Was the house damaged during the occupation?  Was it restored in any way?  It looks in very good shape.

Thanks for any information.

The childrens House was built alon a canal started by Elizabeth I which was supposed to run to St. Petersburg but was never completed. Th eplayhouse was enjoyed by the children of Nicholas II ( for illustration then and now see Kurth's "The Lost World of Nicholas and Alexandra p. 103. The concrete launch was where they could dock boats. See illustration same page. As I understand the house was built for Alexander III when he was a child and contained a sitting room and study all furnished in miniature and his  children and grandchildren all enjoyed it.

There was also a drawbridge that worked with chains across the canal.  You can see Aleksey playing with this in a number of pictures.  The posts were still there the last time I was there.


I found this on the Tsarkoe Selo website


There are a couple of good pics there also

The Children's House is located on an island in the middle of the pond in the Alexander Palace's own park, and called the Children's Island. The small pavilion was constructed in the Empire style according to plans by the architect Gornostaev in 1830 for the children of Emperor Nicholas I. The house consists of a drawing room occupying the entire width of the house, and four small rooms belonging to Alexander Nikolaevich and Maria Nikolaevna (to the right of the drawing room), and Alexandra Nikolaevna and Olga Nikolaevna (to the left of the drawing room). The rooms are fitted out rather simply.

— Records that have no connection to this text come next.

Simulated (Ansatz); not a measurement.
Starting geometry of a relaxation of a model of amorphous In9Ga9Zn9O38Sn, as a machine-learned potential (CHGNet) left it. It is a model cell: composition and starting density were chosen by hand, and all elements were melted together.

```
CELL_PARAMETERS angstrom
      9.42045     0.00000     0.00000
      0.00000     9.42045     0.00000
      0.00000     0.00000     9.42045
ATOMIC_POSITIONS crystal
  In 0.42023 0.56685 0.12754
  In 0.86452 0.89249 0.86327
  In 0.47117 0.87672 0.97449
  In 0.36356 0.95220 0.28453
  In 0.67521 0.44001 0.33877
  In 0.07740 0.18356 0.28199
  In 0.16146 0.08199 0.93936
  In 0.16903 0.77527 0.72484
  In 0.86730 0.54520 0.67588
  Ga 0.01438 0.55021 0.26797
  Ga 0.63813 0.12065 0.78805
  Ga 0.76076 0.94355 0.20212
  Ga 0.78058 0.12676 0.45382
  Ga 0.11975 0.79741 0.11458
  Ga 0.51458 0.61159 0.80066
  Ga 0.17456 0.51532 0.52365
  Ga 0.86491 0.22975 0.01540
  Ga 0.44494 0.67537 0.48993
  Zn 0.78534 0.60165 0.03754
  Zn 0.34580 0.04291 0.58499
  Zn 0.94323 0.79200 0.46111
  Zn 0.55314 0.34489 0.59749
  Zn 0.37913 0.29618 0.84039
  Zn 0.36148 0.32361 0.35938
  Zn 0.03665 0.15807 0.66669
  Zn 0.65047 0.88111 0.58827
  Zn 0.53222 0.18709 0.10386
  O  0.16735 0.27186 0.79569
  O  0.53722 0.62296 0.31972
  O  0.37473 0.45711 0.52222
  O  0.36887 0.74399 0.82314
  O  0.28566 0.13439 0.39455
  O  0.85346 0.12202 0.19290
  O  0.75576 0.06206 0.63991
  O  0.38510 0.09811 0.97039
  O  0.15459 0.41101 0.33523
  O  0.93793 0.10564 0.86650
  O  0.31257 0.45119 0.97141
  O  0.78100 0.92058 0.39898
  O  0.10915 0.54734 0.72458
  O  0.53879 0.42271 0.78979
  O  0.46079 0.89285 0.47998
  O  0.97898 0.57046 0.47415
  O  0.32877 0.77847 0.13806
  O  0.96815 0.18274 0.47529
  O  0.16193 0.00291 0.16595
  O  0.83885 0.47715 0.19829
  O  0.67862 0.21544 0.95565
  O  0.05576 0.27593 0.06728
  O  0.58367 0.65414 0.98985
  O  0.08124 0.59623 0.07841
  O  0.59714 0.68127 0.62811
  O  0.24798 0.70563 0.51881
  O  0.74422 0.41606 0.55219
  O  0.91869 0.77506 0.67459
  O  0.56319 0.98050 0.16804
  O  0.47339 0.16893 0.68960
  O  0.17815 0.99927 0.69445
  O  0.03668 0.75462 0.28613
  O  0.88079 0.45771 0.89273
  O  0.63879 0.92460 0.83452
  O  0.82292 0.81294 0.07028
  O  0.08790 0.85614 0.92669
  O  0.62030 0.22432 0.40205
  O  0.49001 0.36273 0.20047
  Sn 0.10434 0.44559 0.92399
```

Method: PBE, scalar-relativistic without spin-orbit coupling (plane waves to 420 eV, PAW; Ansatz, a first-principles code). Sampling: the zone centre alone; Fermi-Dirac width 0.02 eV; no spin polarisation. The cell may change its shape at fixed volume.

Prior to World War II, these rooms contained children's furniture, which in the room of Alexander Nikolaevich was upholstered in leather, and in the other rooms, in cretonne fabric. In front of the house a marble bust of Emperor Alexander II's tutor was erected with the words "To the Unforgettable Karl Karlovich Merder." To the right of the house is located the "Cape of Good Sasha" where a bust of Alexander Nikolaevich's second tutor, the poet Vasily Zhukovsky, was erected. The bronze plaque on the pedestal displays an engraving of Zhukovsky's poem "The Swan of Tzarskoje Selo." The island could be reached by boat through a lock built in 1898 to allow water from the Cross Canal into the pond, or by small ferry.

Hi Londo954

Thank you so much - your message is so informative.